Additionally, the more ambitious your game design, the more this number of possibilities increases. And not just linearly.

A checkpointed corridor shooter is infinitely easier to playtest than an open world RPG.
 
I guess he just isn't interested in RPGs.

As far as I am concerned, the "industry" (or, well, the part I care about) has already changed. Over the next 2 years 5 isometric party-based PC RPGs will be released. This is change I can believe in.

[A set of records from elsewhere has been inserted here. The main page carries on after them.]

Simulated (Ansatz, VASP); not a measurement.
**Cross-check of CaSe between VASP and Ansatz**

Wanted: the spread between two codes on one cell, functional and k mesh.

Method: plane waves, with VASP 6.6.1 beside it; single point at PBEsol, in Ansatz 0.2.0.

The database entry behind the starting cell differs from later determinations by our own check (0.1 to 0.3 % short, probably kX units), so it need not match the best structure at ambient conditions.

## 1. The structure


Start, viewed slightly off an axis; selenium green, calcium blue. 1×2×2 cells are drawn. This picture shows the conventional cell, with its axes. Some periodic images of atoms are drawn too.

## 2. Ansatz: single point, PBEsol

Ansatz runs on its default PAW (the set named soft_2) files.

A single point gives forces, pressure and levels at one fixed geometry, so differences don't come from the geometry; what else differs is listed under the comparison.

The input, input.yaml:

Five? Project Eternity, Wasteland 2, Dead State,what two am I missing? Are you counting The Banner Saga? Are you including the one from the Divinity folks that I can't recall the name of?
 
Five? Project Eternity, Wasteland 2, Dead State,what two am I missing? Are you counting The Banner Saga? Are you including the one from the Divinity folks that I can't recall the name of?
Divinity Original Sin and Shadowrun Returns.

Come to think of it, I guess Dragon Age 3 technically counts as well. So 6.
 
Additionally, the more ambitious your game design, the more this number of possibilities increases. And not just linearly.

A checkpointed corridor shooter is infinitely easier to playtest than an open world RPG.

While that's broadly true, I feel I do have to highlight that I've seen a *hell* of a lot of bugs that came about due to players *getting somewhere they shouldn't* in games where they have direct control of their character! One advantage of the movement model in this is that the computer always ultimately decrees where your character is going to end up.

As I say, though, your broader point is correct; http://www.xyzzynews.com/xyzzy.6h.html (in the context of a text adventure, but could easily apply beyond that) is a good example of how combinatorial explosion of complexity can get out of hand.

Edit: You know, I had Shadowrun in mind when I started that earlier post, I don't know where it got to by the end of it!
 
Players are *incredibly* hard to second-guess. With as many possible situations as players can come up with, testing them is extremely expensive, and I suspect their publishers didn't allocate enough funds to do so.

Indeed, with that many possibilities, the *first* thing you'd want to do to polish the game would be to do a massive test of the beta version with hundreds or thousands of players to expose as many bugs as possible. Which, critically, the Kickstarter gives them. That's new. I'd expect the beta to be buggy as previous Obsidian projects, but I'd also say that they have *much* more capability to improve on the beta than they have in the past.

I've gone from games programming to programming business software, and the latter has been *significantly* easier to bugfix in because the range of possibilities is *so much smaller* and in many cases *entirely deterministic*. In short: Players are pains in the arse. The games industry would be so much easier if we can eliminate them from the equation!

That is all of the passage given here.